You Are a Writer by Kathy Taylor

This month, Princeton Writes announced an essay contest designed to encourage members of Princeton’s staff to exercise their gifts as writers and to recognize those who express themselves in a particularly clear, creative, and compelling way. Some may hesitate to take advantage of this opportunity on the grounds that they are not “writers,” reserving this title for novelists and journalists or other professional wordsmiths. But as Kathy Taylor, a member of the selection committee that will award the Princeton Writes Prize, points out in this guest post, anyone who conscientiously embraces the challenge of converting thoughts to prose is, in fact, a writer, with something to contribute to the great edifice of words in which we live.

When I am a famous writer, the New York Times interviewer will ask, “When did you know you were going to be a writer?” And I will respond, “Oh, when I was a little girl! I used to go up into our attic and write on an old table next to one of the dormer windows. I’d write poems, short stories, and the first chapters of novels that featured a teenager who had adventures near her home on the coast of Maine (never having seen the coast of Maine). I made up little plays for the neighborhood. In junior high, I was the Features Editor for the student paper (in Hollidaysburg, PA, pop. 5,000).”

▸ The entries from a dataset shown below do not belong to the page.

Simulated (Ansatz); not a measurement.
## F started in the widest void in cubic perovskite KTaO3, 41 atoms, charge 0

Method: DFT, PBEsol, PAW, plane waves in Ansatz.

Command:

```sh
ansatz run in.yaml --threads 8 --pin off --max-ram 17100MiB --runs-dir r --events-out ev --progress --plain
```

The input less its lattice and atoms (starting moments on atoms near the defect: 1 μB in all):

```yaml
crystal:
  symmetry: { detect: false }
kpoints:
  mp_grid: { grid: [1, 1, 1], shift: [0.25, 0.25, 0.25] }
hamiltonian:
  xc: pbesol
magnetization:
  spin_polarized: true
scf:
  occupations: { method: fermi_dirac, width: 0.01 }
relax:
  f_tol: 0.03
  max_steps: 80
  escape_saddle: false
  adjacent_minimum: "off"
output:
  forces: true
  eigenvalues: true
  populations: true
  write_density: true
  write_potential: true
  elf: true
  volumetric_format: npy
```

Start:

Well, here’s what happened after junior high . . .

When I got to high school, I tried out for the student paper – and didn’t get picked. When I was in college, I entered a writing contest to win a chance to be an editorial summer intern at Mademoiselle magazine – and, along with several thousand other college girls, didn’t get picked. Later, when I was in graduate school, there were a number of other instances when my writing “didn’t get picked.”

I was not going to be a famous writer after all. Instead, this is what I did:

  • For a decade, I was in commercial banking, and there I had to write reports and memos, financial analyses, letters and proposals, and sometimes I was asked to help others do the same.
  • For another decade or so, I was a high school teacher, and there I had to write reports and memos, classroom analyses, letters and proposals, and every day I was expected to teach others how to write reports.
  • For the last 15 years, I have been in a University administrative office, and there I have had to write reports and memos, project analyses, letters and proposals, alumni profiles, and from time to time, I have been asked to help others do the same.

Though these three are not at all famous careers, I found that readers understand – and sometimes even enjoy – what I write. And recently a colleague announced to me, “Kathy, you are a writer.”

So, I may not be a “famous” writer, but I am a writer. I think about my word choice, I think about my audience, and I think about how to make my message clear, whatever my message may be.

You may be a lab assistant, a nurse at McCosh Infirmary, an OIT Help Desk administrator, a department manager, or a facilities supervisor. You may produce one report a year or a monthly analysis. Maybe email is your one and only medium. But if you write for your job at Princeton, you are a writer – maybe not a famous writer, but a writer nonetheless.

Kathy Taylor ’74 is Director of Alumni Affairs and Communications in the Office of Alumni Affairs and has been a member of Princeton’s staff since 1999.